Dive Brief:
- Xcel Energy on Dec. 2 filed an advice letter with Colorado regulators to make permanent a residential energy time-of-use (TOU) rate, following a successful pilot program that concluded in July.
- The pilot found customers without solar panels or electric vehicles (EVs) cut their peak demand in both summer and winter by slightly more than 3%. Customers with access to distributed resources were able to produce markedly higher peak savings.
- If the Public Utilities Commission of Colorado approves the TOU filing, Xcel says customers could begin to shift to the new rate beginning in 2021 when the utility rolls out smart meters. The TOU rate would replace the utility's current default summer tiered rates.
Dive Insight:
For customers without a grid-connected device, Xcel's TOU rates generated modest peak savings. But analysis of the pilot by Navigant shows electric vehicles and distributed generation allowed some consumers to reduce peak load by as much as a third.
Xcel's pilot showed a 13.3% average reduction in on-peak consumption for all non-solar participants with EVs, and a 29.9% reduction for solar participants — many of whom have electric vehicles.
Customers without solar panels or an electric vehicle saw a 3.2% average reduction in on-peak consumption.
"It's a combination of customers who are very aware of their different end uses and have the skills to adjust those consumption patterns," Navigant Associate Director of Energy Brian Eakin told Utility Dive.
The savings potential from these customers are "significant," he said. Navigant's analysis produces a "point estimate" of average savings with an 80% confidence interval, meaning some customers saved more and others less. The highest-saving solar customers were able to slash their hourly peak consumption more than 40%.
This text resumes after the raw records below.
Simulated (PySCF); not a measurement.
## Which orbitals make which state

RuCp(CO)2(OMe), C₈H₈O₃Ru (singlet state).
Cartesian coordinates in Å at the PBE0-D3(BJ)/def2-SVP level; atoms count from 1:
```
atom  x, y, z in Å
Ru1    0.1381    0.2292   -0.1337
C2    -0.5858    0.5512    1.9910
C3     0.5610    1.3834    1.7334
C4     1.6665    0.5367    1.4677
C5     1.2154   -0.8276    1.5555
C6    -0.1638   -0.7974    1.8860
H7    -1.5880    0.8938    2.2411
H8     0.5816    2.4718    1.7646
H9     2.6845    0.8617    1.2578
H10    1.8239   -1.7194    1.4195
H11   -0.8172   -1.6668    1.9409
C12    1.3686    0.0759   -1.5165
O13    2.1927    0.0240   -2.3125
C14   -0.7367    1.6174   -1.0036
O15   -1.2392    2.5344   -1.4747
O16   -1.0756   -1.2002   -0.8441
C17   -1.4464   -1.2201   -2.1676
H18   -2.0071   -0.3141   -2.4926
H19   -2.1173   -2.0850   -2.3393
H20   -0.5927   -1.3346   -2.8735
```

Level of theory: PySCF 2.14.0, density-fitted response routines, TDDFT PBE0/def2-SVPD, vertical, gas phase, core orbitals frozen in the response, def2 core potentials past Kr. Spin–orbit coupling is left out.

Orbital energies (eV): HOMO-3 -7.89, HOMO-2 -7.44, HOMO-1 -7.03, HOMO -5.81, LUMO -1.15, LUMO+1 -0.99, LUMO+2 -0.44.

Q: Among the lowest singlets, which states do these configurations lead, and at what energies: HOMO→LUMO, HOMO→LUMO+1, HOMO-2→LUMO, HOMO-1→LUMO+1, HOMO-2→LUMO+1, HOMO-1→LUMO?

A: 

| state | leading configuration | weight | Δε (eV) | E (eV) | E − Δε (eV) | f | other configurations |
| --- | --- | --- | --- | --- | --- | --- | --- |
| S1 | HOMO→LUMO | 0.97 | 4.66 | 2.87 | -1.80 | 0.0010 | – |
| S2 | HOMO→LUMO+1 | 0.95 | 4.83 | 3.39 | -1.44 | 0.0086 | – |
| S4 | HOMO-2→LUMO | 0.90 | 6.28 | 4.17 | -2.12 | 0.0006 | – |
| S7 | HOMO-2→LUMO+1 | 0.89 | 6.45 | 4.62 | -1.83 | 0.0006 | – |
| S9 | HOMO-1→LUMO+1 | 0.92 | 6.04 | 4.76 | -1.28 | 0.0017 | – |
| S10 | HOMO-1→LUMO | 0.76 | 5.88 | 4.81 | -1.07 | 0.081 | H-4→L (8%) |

"These are customers that are very energy savvy and have the technology and skills to respond to a time-of-use rate," said Eakin.
While the peak demand savings are impressive, Navigant Managing Director of Energy Stuart Schare said the study's results extend beyond the numbers.
"There's really a lot to look at," Schare told Utility Dive. "There is a lot of nuance in what Xcel and the state [have] learned."
The pilot showed high customer satisfaction with the pilot as well as growing customer knowledge as the program progressed. Almost all customers changed some behaviors in response to the TOU rates, and those "behavioral responses leave opportunities for enhanced savings," Navigant's research concluded.
Customers in Xcel's TOU rate trial "changed their energy use patterns and liked the new experience of smart meters and online tools, saying their favorite benefits of the trial were having more control over their bills, conserving energy and saving money," utility spokesperson Michelle Aguayo told Utility Dive in an email.
The ultimate goal, said Aguayo, is to give residential customers "more control of their electric use and help them lower their energy bills, especially in the hot summer months, by using electricity when it costs less."
Xcel's TOU pilot was the result of a 2016 settlement which included customer pricing plan options. The utility did make some "tweaks" from the pilot to the plan it filed last week, said Eakin, modifying peak hours slightly and flattening out the actual rates.
Expect more TOU pilots as popularity of structure grows
TOU rates are becoming more attractive as utilities look for ways to cut their peak demand. Navigant is currently working on similar analyses for other utilities, as stakeholders and regulators are wary of how changing rate structures can impact customers.
Schare said more utilities will likely run TOU pilots as the rates become common.
"Many commissions and stakeholders want to see a pilot, to see how part of their constituency might be affected," said Schare. And while there are many studies on TOU impacts available, there is a tendency for states to want their own analysis.
"Many states have a belief, right or wrong, that what happens next door will not apply to them," said Schare. "I would expect most states will try pilots" before rolling out a TOU rate to customers.
Understanding the impact on consumption and demand is "only a piece of what there is to learn from a pilot," Eakin said. The important findings for Xcel, he said, will go beyond system impacts.
"Utilities learn how to communicate with customers about rate structures, how to provide education and help customers understand the rate," Eakin said. "A pilot is a small-scale version of what they will be doing later on, ... [through pilots] utilities learn the most about how to market the program and how to help customers understand the rates."